29 January 2009

Girls and Comics

Click on this entry's title to read an interesting article about girls and comic books from Publishers Weekly. Along with insights from folks in the comics industry, prolific children's and YA writer Jane Yolen discusses her relationship with comics and plans for her new graphic novel.

1 comment:

  1. POST #1:
    The following quotation comes from the article:
    Indeed, not marketing to teens seems to be one of the more effective ways of marketing to them. “I think teens are smart enough to know when something has been created for their market and stay way from it,” says Dan Vado, president and publisher of Slave Labor Graphics, whose books such as Jhonen Vasquez’ Johnny the Homicidal Maniac have a strong following among teen girls and were carried in Hot Topic stores for years. “People like me or some other publisher trying to figure them out or trying to market to them is useless, you have to start with a sincere story and creator, or it all goes to hell.”

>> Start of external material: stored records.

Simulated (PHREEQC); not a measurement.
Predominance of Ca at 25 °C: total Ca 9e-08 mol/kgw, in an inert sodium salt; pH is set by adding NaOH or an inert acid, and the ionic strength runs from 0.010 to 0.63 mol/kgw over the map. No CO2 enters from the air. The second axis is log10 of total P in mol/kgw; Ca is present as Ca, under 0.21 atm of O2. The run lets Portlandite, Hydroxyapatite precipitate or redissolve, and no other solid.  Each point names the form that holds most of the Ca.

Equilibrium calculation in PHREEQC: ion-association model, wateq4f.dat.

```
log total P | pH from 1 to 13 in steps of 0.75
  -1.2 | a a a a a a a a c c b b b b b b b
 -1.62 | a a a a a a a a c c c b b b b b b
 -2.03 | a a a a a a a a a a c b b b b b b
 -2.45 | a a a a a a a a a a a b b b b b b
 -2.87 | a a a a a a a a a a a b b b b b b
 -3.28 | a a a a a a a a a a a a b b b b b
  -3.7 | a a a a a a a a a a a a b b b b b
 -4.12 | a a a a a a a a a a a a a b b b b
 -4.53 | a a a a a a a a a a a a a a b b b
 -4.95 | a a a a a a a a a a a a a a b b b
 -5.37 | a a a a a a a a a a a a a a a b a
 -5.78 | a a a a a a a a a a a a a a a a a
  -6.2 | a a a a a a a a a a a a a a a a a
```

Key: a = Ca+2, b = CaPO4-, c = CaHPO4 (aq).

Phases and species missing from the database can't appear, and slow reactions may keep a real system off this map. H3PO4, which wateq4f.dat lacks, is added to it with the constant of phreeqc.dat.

    This is a fascinating statement, and what a conundrum for marketers trying to capture the lucrative teen market. After all there’s nothing as uncool as trying to seem cool. What I find really interesting is the cross-marketing done in the comic book industry that’s mentioned further on in this post. Gerard Way’s dual career as the My Chemical Romance frontman and comic book artist seems to make him an ideal candidate for the teen girl market. My now-19 year old daughter was a huge fan of MCR a couple years ago; no doubt she would have been a highly desirable customer for his comic book art as well. So what would make a crossover artist like this appealing to teen girls? In the case of Gerard Way, it’s got to be sex appeal. In fact, I can’t think of too many bands that my daughter screeched over while in high school that didn’t feature hotties as the frontmen! Let me offer you a virtual look at the posters on her wall: MCR, Green Day, the Pink Spiders, Hello Goodbye, Blink 182, etcetera. Now, admittedly, with some of these dudes, beauty is definitely in the eye of the beholder. An old gal like me just doesn’t get the appeal of a pierced lip, but then I’m not the target market for comic books either! I’m wondering if more bands will pick up on the idea of cross-marketing to teens via the comic book trade. Obviously, Way is an artist in his own right, but certainly rock bands could hire artists to produce books for them. After all, back in my day, the Archie series of comic books became a TV show, and then the Archie characters’ fake band actually had a Number 1 hit in 1969: “Sugar Sugar”. Guess who bought that single after reading the comics (and watching the Saturday morning cartoon). Cross-marketing worked even in the dark ages before the Internet; I can only imagine its potential now.